About

A writer, a teacher, and a counselor who has been inside the schools.

Zelda Thomas

I am Zelda Thomas. For more than twenty years I have worked with students as a teacher, editor, and college counselor, drawing out what is real and specific in their thinking and helping them shape it into something an admissions reader will want to read.

I hold an M.Ed from Teachers College, Columbia University, and am finishing my College Counseling certification at the University of San Diego. Before counseling full time, I taught high school English at The Blake School in Minneapolis and Stamford High School in Connecticut.

I attended Sarah Lawrence and Columbia, spent summers at Harvard, lived inside Yale and Williams for stretches of time, and have built real relationships with admissions officers at schools across the country. I am a member of the Independent Educational Consultants Association (IECA), the National Association for College Admission Counseling (NACAC), and the Midwest Association for College Admission Counseling (MACAC).

Born in Mexico and shaped by a life lived across continents, I bring a globally minded perspective to every student I work with. After a year in Milan, I now serve families in Europe applying to American universities, American families drawn to the rich landscape of English-taught programs across Europe, and students from anywhere in the world navigating an increasingly international set of choices.

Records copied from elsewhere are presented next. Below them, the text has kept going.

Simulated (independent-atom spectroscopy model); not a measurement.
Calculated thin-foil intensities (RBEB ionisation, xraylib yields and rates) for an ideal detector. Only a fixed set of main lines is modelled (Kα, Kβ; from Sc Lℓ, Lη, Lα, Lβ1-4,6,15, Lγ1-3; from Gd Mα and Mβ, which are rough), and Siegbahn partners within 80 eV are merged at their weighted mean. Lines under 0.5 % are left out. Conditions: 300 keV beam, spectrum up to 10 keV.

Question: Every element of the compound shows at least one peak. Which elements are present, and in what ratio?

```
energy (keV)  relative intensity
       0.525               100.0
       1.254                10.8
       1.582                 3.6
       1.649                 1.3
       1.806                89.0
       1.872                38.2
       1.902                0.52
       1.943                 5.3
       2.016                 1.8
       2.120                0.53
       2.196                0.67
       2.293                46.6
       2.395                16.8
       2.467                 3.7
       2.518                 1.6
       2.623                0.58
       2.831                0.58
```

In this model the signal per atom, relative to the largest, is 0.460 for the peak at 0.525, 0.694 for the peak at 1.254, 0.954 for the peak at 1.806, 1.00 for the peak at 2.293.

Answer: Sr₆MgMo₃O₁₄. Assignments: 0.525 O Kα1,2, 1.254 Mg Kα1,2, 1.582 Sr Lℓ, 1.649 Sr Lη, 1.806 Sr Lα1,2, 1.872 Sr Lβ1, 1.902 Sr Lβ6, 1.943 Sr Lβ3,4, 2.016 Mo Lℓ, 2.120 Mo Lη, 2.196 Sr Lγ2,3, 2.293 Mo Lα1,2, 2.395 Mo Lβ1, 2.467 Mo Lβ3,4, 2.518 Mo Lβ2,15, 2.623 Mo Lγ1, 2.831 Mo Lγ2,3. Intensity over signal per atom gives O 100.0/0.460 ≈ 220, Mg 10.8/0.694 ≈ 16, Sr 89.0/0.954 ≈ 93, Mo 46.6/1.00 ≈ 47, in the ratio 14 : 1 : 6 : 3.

I am also the mother of three. I have walked the college process twice already, once to Columbia and once to the Savannah College of Art and Design, and I am now in it again with my eighth grader, who is doing everything he can to be himself in an authentic way and building independent pursuits over his summers. I know this road from the inside, as a parent as well as a counselor.

Education

BA, Sarah Lawrence College · M.Ed, Teachers College, Columbia

Certification

College Counseling Program, University of San Diego

Affiliations

Member, NACAC · IECA · MACAC

Why an independent counselor

What an independent college counselor actually does. And why the right credentials matter.

An independent college counselor works one-on-one with a family, outside the school system, with the time and focus that an overstretched high-school office cannot offer. The job is to know your student deeply, build a college list that genuinely fits, shape the academic and extracurricular path that gets them there, and guide the writing and applications from first draft to final decision.

Anyone can call themselves a college counselor. The reason to insist on an IECA, NACAC, and MACAC member is that those organizations require formal training, ongoing professional development, hundreds of documented campus visits, direct relationships with admissions offices, and a strict ethical code. Membership is not handed out, it is earned, maintained, and accountable.

IECA · Independent Educational Consultants Association. NACAC · National Association for College Admission Counseling. MACAC · Midwest Association for College Admission Counseling.